All things considered, it’s entirely possible that Schenn could improve even more next year, as well. He’s been on the upswing for the last three years, and a healthier Flyers lineup in coming seasons could make him a more attractive asset salary-wise in as little as another season.
His possession impact on the team was somewhat one-dimensional, and he didn’t have the strongest two-way game.
However, assuming that the Flyers are still trending up, though, the possibility of continued improvement puts him in a position to become a quality top-six power forward for the club for years to come. His defensive weaknesses won’t seem like as much of a flaw if he’s putting up 25-30 goals each and every season.
Given the way his career has been trending, though, arbitration, and, as a result, another bridge deal, likely won’t be the best course of action for the winger.
Let’s assume, for the time being, that they’re heading to arbitration because they just haven’t been able to find a middle ground monetarily. The best-case scenario, which has Schenn hoping to find a way to stay with the Flyers long-term, is perfectly reasonable to consider right now.
To start, it’s hard to imagine that the Flyers will have a season as unlucky as they did this year in either of the coming seasons and that could affect whether Schenn would see a considerable raise after a bridge deal.
Players like Sean Couturier and Jakub Voracek aren’t likely to struggle in the future like they did this past year, surpassing Schenn as potential point producers and weakening his argument that he deserves to become the team’s third highest-paid forward.
There’s also money allocation to consider in the coming seasons.
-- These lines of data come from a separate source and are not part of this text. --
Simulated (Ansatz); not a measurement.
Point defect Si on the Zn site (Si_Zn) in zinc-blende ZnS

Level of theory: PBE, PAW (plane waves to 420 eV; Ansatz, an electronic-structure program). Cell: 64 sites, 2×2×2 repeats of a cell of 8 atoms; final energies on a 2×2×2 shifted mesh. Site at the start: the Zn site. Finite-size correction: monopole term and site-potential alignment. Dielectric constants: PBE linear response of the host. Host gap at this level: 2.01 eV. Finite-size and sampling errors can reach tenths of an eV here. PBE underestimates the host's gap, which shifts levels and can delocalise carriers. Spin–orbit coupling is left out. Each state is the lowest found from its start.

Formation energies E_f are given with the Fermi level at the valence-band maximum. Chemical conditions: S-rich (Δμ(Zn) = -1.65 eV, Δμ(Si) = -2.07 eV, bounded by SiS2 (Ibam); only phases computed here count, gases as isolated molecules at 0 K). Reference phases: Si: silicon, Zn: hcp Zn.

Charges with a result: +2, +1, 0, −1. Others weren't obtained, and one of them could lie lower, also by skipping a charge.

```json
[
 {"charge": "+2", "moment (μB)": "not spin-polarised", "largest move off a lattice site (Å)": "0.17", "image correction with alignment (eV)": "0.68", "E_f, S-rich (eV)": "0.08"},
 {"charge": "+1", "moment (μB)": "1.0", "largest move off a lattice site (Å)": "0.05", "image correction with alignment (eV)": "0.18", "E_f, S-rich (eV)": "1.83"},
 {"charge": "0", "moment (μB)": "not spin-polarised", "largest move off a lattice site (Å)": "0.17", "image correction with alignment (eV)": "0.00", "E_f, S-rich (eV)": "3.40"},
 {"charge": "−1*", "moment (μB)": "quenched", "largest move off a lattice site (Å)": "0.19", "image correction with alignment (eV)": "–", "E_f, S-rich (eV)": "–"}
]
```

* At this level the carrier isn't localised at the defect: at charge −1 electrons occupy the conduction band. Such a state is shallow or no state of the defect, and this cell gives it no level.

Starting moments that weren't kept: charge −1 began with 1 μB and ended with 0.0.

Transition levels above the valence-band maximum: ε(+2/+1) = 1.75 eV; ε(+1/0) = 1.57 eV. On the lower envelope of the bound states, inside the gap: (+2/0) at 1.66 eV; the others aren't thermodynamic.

Scott Laughton should take up roughly $2 million per season on his next deal, just assuming he performs similarly next year to this year. Nick Cousins also had a solid season at the NHL level, putting up 11 points in 36 regular season games; he could command an uptick in salary, as well.
The blue line could see salary bumps for both Michael Del Zotto and Shayne Gostisbehere next summer — with Gostisbehere’s next deal likely seeing a significant increase from his current entry-level deal. And with goaltending up in the air after this season, there’s a lot about the Flyers’ finances that could be volatile soon enough.
For Schenn, that makes a long-term deal now his safest option.
The worst case scenario with a long-term deal would be that Schenn outperforms the way he played last year, making any deal he signs now look like a steal as each and every season passes by.
If he underperforms, though — or simply slips relative to his teammates — he’ll know he isn’t at risk of losing money.
That’s not to say, of course, that the offer the Flyers have come into arbitration with is the one Schenn should take.
Ideally, the winger is worth somewhere right in the middle of the two asks; he may not be $5.5 million per season worthy, but he’s certainly worthy of sitting on a deal that touches that $5 million per season marker.
If he can find a way to get the Flyers to agree to that long-term, it would seem foolish not to.